I work across multiple programming languages over years, and I think that every language has its own philosophy and its own way to achieve certain objectives (either it being the best is subjective).
Typescript is one language that I have to work with closely recently. While I appreciate some of the good things TS can bring to developers, I wouldn't say it is one-size-fit-all language for all the practical use cases.
In this particular discussion, I think a elaboration of how you can achieve "code as documentation" with inferred types in TS with some code example would be helpful. (Though I personally thing proper unit tests and JDoc would server better in this particular aspect, and it is not a TS specific thing).
I updated the original comment with examples. I don’t understand the “tone” comment though. If you’re reading my comments and assuming that I have some kind emotion behind them, then that’s a tone that you’re projecting onto it. My goal has always been to spread knowledge and enthusiasm.
As for the testing comment, every professional project I’ve developed recently has over 75% test coverage and it uses TypeScript. Why does everyone bring up testing vs types like they’re mutually exclusive? I like both. A lot.

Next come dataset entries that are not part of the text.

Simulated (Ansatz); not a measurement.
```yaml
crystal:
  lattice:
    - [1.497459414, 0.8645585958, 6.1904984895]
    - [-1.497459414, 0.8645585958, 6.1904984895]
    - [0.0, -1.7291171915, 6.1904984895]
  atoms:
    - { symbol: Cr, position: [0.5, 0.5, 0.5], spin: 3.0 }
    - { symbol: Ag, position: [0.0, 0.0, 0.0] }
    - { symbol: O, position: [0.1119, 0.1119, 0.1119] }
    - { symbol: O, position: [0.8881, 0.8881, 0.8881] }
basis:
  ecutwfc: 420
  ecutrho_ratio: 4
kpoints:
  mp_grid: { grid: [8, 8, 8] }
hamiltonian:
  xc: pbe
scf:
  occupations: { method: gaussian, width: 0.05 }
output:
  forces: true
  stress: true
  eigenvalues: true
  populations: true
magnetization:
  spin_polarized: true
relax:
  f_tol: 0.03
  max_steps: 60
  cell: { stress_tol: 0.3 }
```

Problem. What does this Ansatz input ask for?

I do not think testing and typing are "mutually exclusive". But one of the "pros" people keep pitching about Typescript is the "code as documentation" and "less error" talking point, which I think is already achieved by having proper unit tests whether the language is typed or not.
I could be biased here, but just talking about this specific "merit" Typescript can give is not convincing to me. It could be also due to working style, because I tend to write very thorough unit test coverage (~98% across the projects I developed in the past few years).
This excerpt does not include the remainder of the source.